Version v3.0.0, included a refactoring of the tokenizers' backend to allow a simpler and more flexible [user-facing API](https://huggingface.co/transformers/preprocessing.html).

This refactoring was conducted with a particular focus on keeping backward compatibility for the v2.X encoding, truncation and padding API but still led to two breaking changes that could have been avoided.

This patch aims to bring back better backward compatibility, by implementing the following updates:
- the `prepare_for_model` method is now publicly exposed again for both slow and fast tokenizers with an API compatible with both the v2.X truncation/padding API and [the v3.0 recommended API](https://huggingface.co/transformers/preprocessing.html).
- the truncation strategy now defaults again to `longest_first` instead of `first_only`.

Bug fixes and improvements:
- Better support for TransfoXL tokenizer when using TextGenerationPipeline https://github.com/huggingface/transformers/pull/5465 (TevenLeScao)
- Fix use of meme Transformer-XL generations https://github.com/huggingface/transformers/pull/4826 (tommccoy1)
- Fixing a bug in the NER pipeline which lead to discarding the last identified entity https://github.com/huggingface/transformers/pull/5439 (mfuntowicz and enzoampil)
- Better QAPipelines https://github.com/huggingface/transformers/pull/5429 (mfuntowicz)
- Add Question-Answering and MLM heads to the Reformer model https://github.com/huggingface/transformers/pull/5433 (patrickvonplaten)
- Refactoring the LongFormer https://github.com/huggingface/transformers/pull/5219 (patrickvonplaten)
- Various fixes on tokenizers and tests (sshleifer)
- Many improvements to the doc and tutorials (sgugger)
- Fix TensorFlow dataset generator in run_glue https://github.com/huggingface/transformers/pull/4881 (jplu)
- Update Bertabs example to work again https://github.com/huggingface/transformers/pull/5355 (MichaelJanz)
- Move GenerationMixin to separate file https://github.com/huggingface/transformers/pull/5254 (yjernite)

3.0.0

Not secure

New tokenizer API, TensorFlow improvements, enhanced documentation & tutorials

Breaking changes since `v2`

- In 4874 the language modeling BERT has been split in two: `BertForMaskedLM` and `BertLMHeadModel`. `BertForMaskedLM` therefore cannot do causal language modeling anymore, and cannot accept the `lm_labels` argument.
- The `Trainer` data collator is now a method instead of a class
- Directly setting a tokenizer special token attributes (e.g. `tokenizer.mask_token = '<mask>'` now only associate the token to the attribute of the tokenizer but doesn't add the token to the vocabulary if it is not in the vocabulary. Tokens are only added by using the `tokenizer.add_special_tokens()` and `tokenizer.add_tokens()` methods
- The `prepare_for_model` method was removed as part of the new tokenizer API.
- The truncation method is now `only_first` by default.

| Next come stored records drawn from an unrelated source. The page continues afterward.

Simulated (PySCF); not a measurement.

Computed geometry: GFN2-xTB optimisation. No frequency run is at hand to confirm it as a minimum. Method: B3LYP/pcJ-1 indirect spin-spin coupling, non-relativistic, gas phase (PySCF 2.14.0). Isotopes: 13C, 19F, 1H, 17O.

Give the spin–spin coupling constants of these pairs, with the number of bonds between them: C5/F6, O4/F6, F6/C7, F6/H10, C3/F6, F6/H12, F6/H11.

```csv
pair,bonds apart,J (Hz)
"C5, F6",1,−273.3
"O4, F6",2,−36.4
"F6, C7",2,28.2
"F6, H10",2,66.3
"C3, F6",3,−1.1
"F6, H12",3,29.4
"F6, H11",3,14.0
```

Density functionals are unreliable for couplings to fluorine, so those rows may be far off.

New Tokenizer API (n1t0, thomwolf, mfuntowicz)

The tokenizers has evolved quickly in version 2, with the addition of rust tokenizers. It now has a simpler and more flexible API aligned between Python (slow) and Rust (fast) tokenizers. This new API let you control truncation and padding deeper allowing things like dynamic padding or padding to a multiple of 8.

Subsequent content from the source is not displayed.